So, the other day I decide that I’m just too bored. I’ve got to do something! Learning to juggle just really wasn’t getting me too excited so I took out my camera kit and decided to go downtown and do what I am calling a “bored walk”. I was trying to find things that reminded me of God or just things that I found interesting to shoot. I spent a couple hours just walking and enjoying myself. It was actually pretty fun–worth the effort. I came up with several photos that I thought I would share. They have also inspired some thoughts that I’d like to blog about.
This first photo I’m going to call “broken chains”.
To me, this makes me think of Romans Chapter 6 in Scripture. This chapter has been bitter-sweet for me. On one hand, it offers amazing hope and really is “good news”. On the other hand, it can be discouraging. Let me explain…
First of all, don’t feel like I’m going to start preaching to you. I’m not trying to pretend that I’m a Christian and you’re not so you better get on board. Not at all. In fact, I’m still trying to figure out what it means to get on board. Anyway, what I read in this chapter is that the writer (Paul) begins with a discussion of what baptism symbolizes. Why do people get baptized? Well, because it symbolizes what is supposed to happen in the life of a genuine Christian. All at once they die to everything they formerly were and their life of sin and all that entails. Old things pass away. And, they also become new. They get a new life with power over sin. Jesus died and was raised from the dead. The gospel promises the same thing to Christians. And they are baptized in commemoration of that change.

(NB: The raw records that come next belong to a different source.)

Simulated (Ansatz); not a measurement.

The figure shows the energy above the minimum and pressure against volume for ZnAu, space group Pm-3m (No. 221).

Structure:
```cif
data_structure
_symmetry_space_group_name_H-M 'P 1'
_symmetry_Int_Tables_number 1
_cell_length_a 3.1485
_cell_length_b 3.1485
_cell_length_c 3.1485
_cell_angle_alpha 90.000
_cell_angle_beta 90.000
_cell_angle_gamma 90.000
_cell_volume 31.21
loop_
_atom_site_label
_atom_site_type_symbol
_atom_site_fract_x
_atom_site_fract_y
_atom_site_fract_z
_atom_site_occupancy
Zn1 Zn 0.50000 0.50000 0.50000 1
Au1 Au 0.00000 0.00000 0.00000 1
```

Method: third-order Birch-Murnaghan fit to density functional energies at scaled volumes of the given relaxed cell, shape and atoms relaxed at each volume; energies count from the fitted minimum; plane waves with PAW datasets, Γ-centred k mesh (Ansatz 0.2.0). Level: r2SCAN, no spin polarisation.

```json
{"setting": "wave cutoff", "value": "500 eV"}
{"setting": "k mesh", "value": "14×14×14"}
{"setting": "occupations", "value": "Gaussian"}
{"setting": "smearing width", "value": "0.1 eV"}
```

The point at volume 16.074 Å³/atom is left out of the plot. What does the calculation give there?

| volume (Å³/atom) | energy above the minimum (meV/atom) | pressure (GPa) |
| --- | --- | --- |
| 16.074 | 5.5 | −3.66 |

That happened to me 15 years ago. When I was baptized at age 23, my life truly had changed. I had left all of my former ways and began a completely new life–seriously I mean that. EVERYTHING changed! I no longer desired the old things from before. All my tastes and desires changed. I now found the Bible and God and religion to be very appealing… For about three years or so. Then, something happened. A beast awakened in me that I had not known was there.
It all started with a pop-up on my computer. I lingered too long in curiosity. It was the first time I had ever seen porn on the computer screen. I didn’t want it, but I kind of did at the same time. I don’t know what happened but I made some wrong choices that led to more wrong choices that led to keeping secrets (essentially lying) that led to habits that led to full-blown addiction which has led to some real emotional scars and problems in my marriage, etc. ONE POP-UP OVER A DECADE AGO!
Anyway, my baptismal experience didn’t seem right anymore. I struggled so many times wondering what had gone wrong. I felt out of control because no matter how many times I tried to quit, I kept going back. Sometimes I would quit for months only to return to what had become my comfort food.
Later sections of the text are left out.